As to entertainment, a couple of songs were sung for Didi. One of the other guests was a Tibetan woman from McLeod Ganj who was a very talented singer. Just before she started to sing, Anya asked me if I could sing something for Didi as well, so I had just a few minutes to pull something together, which I was glad to do. If it was ever a secret to begin with, the fact that I am a decent Western classical singer is very public knowledge now. And here I was worried about having opportunities to sing here. I need to practice a bit more though so I don't keep singing the same two songs every time anyone asks me.

After the singing, there was a short clown show. Dr. Barbara has some friends from Germany in an avocational clown troupe that she invited to come and do a tour of performances in the area. As it happened, their tour just began, so they were invited to come perform at Didi's party as well. It really made for an exciting event.

The party was also a great place to meet interesting people. I got to talk to Sister Celia about what it's like being a Catholic missionary in a heavily Hindu area and what brought her here. I met a few clients of Didi's who just moved back from living in Bloomington, Minnesota (where my dad grew up). They had been electrical engineers trained at Iowa State University in Ames, Iowa (where my mom grew up). We had a great time exchanging nostalgia for Minnesota. Right now, Didi is building a house for them and they invited me to come visit them once their house is done. It's funny how one can find a little piece of home no matter where you go in the world.

Saturday, October 10, 2009

Reason to Party

Life has been pretty quiet lately, but this weekend is sure to get exciting, namely because of birthdays. Didi's 80th birthday is tomorrow. Phillip, the Austrian volunteer at Nishta, is also turning 20 tomorrow. Add me to the mix, turning 23 today, and Anya's grandma whose birthday was on Wednesday, and there's plenty of reason to party.

Didi is throwing a huge party tomorrow with as many as 100 guests expected. She has, however, thrown all the rest of us with birthdays around now on the bill of guests of honor. Druv, another one of Anya's neighbors, planned to throw a young people birthday party tonight for Phillip. Upon finding out that he was throwing a party for Phillip on my birthday, it became my birthday party too. Wanting to do something special myself, I invited some friends to join me for dinner at a delicious little Japanese restaurant up in McLeod Ganj last night. It wasn't much of a party, in a sense, but it was still a lovely evening.

Stepping backwards, since I teach today but had yesterday off, I decided to get all my lesson planning done the day before and give myself a fun day. First, I went up to Dharmsala with Roni to go fabric shopping. It was super fun to go from shop to shop and see what each had in stock. After about an hour of this, I came out with makings for two new suits and five meters of an ugly yet cheap fabric to make a mock-up of a costume I am planning. (Finally getting some thread, I turned the hem of the dupata that the tailor had surged in white. I forgot just how calming hand sewing is for me and I look forward to having a project to work on.)

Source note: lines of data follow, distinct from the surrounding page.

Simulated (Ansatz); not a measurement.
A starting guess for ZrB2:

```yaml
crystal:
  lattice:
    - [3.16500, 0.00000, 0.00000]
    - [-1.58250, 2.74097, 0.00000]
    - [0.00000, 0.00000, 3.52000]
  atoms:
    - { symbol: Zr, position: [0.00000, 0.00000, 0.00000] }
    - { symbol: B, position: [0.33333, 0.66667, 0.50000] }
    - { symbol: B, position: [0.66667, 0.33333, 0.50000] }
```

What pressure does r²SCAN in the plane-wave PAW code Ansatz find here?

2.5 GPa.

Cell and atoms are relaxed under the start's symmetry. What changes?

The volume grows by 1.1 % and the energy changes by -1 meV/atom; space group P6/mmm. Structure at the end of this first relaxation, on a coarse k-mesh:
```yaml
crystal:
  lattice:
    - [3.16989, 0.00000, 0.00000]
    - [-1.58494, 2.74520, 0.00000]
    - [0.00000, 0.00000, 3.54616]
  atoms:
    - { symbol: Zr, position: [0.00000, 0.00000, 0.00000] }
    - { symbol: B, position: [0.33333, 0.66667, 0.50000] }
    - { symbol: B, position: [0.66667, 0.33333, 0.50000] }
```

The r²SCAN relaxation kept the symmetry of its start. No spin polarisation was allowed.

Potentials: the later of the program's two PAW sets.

I had never been fabric shopping myself before, so it was a fun adventure. The first suit makings I got were already in a set. It's sage green and sort of straw color. Very pretty. The second suit was at a store that had some by-the-meter fabric. I found a very nice sky blue with gold swirls on it to make a cameez (tunic shirt) and a matching sheer fabric that faded form that blue to purple and fuchsia for the dupata (scarf). The salwar (pants) fabric that went with it had rather ugly flowers on it, so I decided to play mix-and-match. I found a really nice light lavender fabric that I liked, but there wasn't enough on the bolt to make a pair of salwar. The shopkeeper then tried to convince me to pick all sorts of pink and blue fabrics instead, but none of them really fit with what I wanted. After arguing with him for quite some time, he finally left the shop and shortly returned with a full bolt of the same lavender. “From my other shop,” he explained. Why didn't he do that to begin with?

After that, I went up to McLeod Ganj to meet Anya's grandparents. They just arrived up here on Thursday night, and, since Anya had to teach yesterday, she suggested that I go hang out with them for the afternoon. They really are wonderful people, over eighty years old and in fantastic shape from doing daily yoga and long walks. Her grandma almost out-walked me. Her grandpa is Indian from Mumbai, a retired engineer, and her grandma is a retired art historian. Between the two of them, I got great explanations of the temples that we visited, historically, artistically, and religiously.

We had lunch at a little coffee shop while we hunted through their travel guide for something to do. We eventually settled on a nice walk to the next town over, Bhagsu. It was about 4km round trip and very pretty. We wound up at a Shiva temple that was partly under construction, but it did have a swimming pool (for ritual washing, I assume). There was also a waterfall on the mountainside beyond the temple. We didn't walk all the way up to it, but we did get a pretty good look from the exit of the temple. Upon returning to McLeod Ganj, we bought some postcards and sat at another coffee shop, drinking lassis and writing postcards until Anya arrived after work.

Once Anya got there, we ran into Phillip at a book store and headed to the Japanese restaurant Lung Ta (definitely not a Japanese name). Vandana and Roni met us there later. The food was absolutely delicious and Anya's grandparents treated us all, since it was a birthday celebration. After dinner, we moved onto Nick's Italian Kitchen for dessert where we had a nut brownie with ice cream and chocolate sauce (the best thing on their dessert menu, I think.) By that time, it was late, so we got a taxi and headed home. It was a great way to spend my pre-birthday.

Today, to celebrate, I decided to wear my nice suit. It is a special occasion after all. I've come to realize that it's really up to you to make your birthday exciting, so I'm doing well so far. Vandana and Devika came over this morning to wish me a happy birthday. They had made me breakfast and gave me a box of tea bags as a gift. It was all delicious. Vandana also stuck her head into my class this morning and announced that it was my birthday, prompting congratulations from my students. I really am growing to love my students and teaching their classes.

So far, the weekend is off to a good start. We'll see how the rest of the parties go. In the mean time, I need to make some cards for Phillip and Didi.

Sunday, October 4, 2009

Walk in the Clouds

Yesterday I witnessed some amazing weather. I was in my room doing some writing when I happened to look outside and saw what looked like huge plumes of smoke blowing by. I rushed outside to my porch to find that it wasn't smoke, but clouds on their way up the mountain.

I know that fog is really just a low-lying cloud, but this was different than any fog I have ever experienced. You could see the edges and wisps of the clouds as they blew by. If I stuck out my hand, it would be in one of those wisps. It was that close and that clear around it. It was strange to look around me, as each cloud passed by, it was like my vision blurred to my surroundings.

Soon the clouds dispersed and a light rain fell. It was really a beautiful thing to behold.